As the West postures as the global guardian of human rights and democracy, it turns a blind eye – or worse, lends direct support – to the ongoing ethnic cleansing of Christians, Alawites, and Druze in Syria.
The recent Western-endorsed “political transition” has effectively handed over power to radical jihadists, who are now purging the very communities that have lived in the Levant for millennia. What we are witnessing is nothing short of a genocide, a methodical destruction of entire peoples whose only crime is existing outside the rigid framework of Sunni fundamentalism.
For over a decade, Western policymakers, intoxicated by their obsession with regime change, have destabilised Syria under the pretext of “democracy promotion”. The outcome? A shattered country where radical Islamist factions, backed by Turkey, Qatar, and Western intelligence networks, now hold power.
Of course, the so-called “moderate rebels” have revealed their true nature, cut from the same ideological cloth as ISIS and Al-Qaeda. Yet, instead of condemning this jihadist resurgence, Western governments and media have celebrated it as a victory for freedom.
In reality, this transition has opened the floodgates for mass persecution. In areas now controlled by these Islamist factions, Christians, Alawites, and Druze face execution, forced conversions, and the destruction of their churches and shrines.
Towns that were once bastions of coexistence – like Maaloula, Saidnaya, and Suqaylabiyah – are now targets for extermination. The very people who refused to bend the knee to Salafist terror are now being hunted down with Western complicity.
However, this genocide is not just a Middle Eastern tragedy. It is a European one too. The Christians of Syria and the Levant have, for centuries, identified as Rum (meaning “Roman”) and Antiochian Greeks – heirs to Byzantium, Hellenistic culture, and European civilisation.
These are not foreigners to us; they are our kin, a living extension of European identity in the Near East. They are descendants of a heritage that stretches back to Constantinople, the beating heart of European civilisation before it was choked by Ottoman blades.
They call themselves “Rum” not because they hail from Italy but because they embody the Eastern Roman legacy, the Orthodox soul of a Europe that once spanned the Mediterranean. Their churches dot the Levant, their liturgy hums in Greek and Aramaic, their traditions are a living thread to our own cultural tapestry.
Yet here they are, butchered by fanatics who see their crosses as targets, while Europe sips espresso and debates sanctions on Russia only. Do we realise that the destruction of these communities is not merely an attack on religious minorities, but a deliberate erasure of Europe’s cultural and spiritual footprint in the region?

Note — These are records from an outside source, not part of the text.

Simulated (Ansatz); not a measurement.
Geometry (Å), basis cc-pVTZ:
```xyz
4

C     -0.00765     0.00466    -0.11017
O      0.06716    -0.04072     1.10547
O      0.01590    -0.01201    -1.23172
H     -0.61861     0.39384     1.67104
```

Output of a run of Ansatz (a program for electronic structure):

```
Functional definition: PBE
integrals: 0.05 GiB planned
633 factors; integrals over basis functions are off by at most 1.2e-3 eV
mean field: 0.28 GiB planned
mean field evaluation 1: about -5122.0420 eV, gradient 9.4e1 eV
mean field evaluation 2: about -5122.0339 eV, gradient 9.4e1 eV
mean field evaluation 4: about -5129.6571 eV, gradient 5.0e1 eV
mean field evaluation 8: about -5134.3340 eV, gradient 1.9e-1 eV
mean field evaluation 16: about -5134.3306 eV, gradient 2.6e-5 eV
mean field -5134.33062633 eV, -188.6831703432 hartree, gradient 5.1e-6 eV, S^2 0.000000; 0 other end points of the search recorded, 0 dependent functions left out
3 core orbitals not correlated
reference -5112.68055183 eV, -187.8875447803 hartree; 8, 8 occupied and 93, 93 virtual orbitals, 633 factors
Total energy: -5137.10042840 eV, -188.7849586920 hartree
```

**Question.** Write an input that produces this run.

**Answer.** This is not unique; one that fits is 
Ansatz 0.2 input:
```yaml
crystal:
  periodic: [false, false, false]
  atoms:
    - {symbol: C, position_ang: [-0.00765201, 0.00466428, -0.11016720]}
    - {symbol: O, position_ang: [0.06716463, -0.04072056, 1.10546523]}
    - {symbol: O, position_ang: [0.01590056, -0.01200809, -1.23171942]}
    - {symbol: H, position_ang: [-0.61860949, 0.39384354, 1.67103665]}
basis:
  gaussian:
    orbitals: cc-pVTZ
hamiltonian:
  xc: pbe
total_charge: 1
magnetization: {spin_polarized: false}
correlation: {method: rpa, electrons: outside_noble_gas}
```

Where is the European Union? Where are the Christian leaders of the West? Silent. Or to be honest, worse than silent: they are endorsing the very forces responsible. Brussels, London, and Washington shed crocodile tears over “human rights” while backing the jihadists who desecrate the ancient churches of Syria, that have stood for over a thousand years.
At the heart of this carnage is Turkey, the ever-ambitious heir to the Ottoman Empire, whose hands are stained with the blood of Armenians, Greeks, and Assyrians from past genocides.
Ankara has long harboured plans to reshape northern Syria, flooding it with loyalist Islamist mercenaries while driving out native Christians, Alawites, and Kurds. Erdogan’s expansionist vision is no secret. He envisions a Sunni caliphate stretching from Anatolia into the Arab world, one where non-Muslims and heterodox Muslims have no place.
And yet the EU continues to appease Erdogan, funnelling billions into his war machine under the guise of “refugee agreements”. The West, instead of sanctioning Turkey for its complicity in jihadist expansionism, rewards it with strategic concessions. It is a grotesque betrayal, not just of Syria’s minorities, but of Europe’s own geopolitical and historical interests.
This is not just another war in the Middle East. It is a civilisational struggle, one where the survival of the last European Christians in the Near East is at stake. Europe must awaken from its slumber and recognise that this is our fight too.
If we continue to allow jihadi-sympathisers and Sunni imperialists to dictate Syria’s fate, we will soon find that the last Rum Christians of the East have vanished, their churches reduced to rubble, their heritage erased.
History will not forgive those who stand idle while a jihadist regime, propped up by the very governments that claim to uphold democracy, commits ethnic cleansing under our watch. If the West truly stands for human rights, let it prove it now. Not with empty words, but with action. The time for silence is over.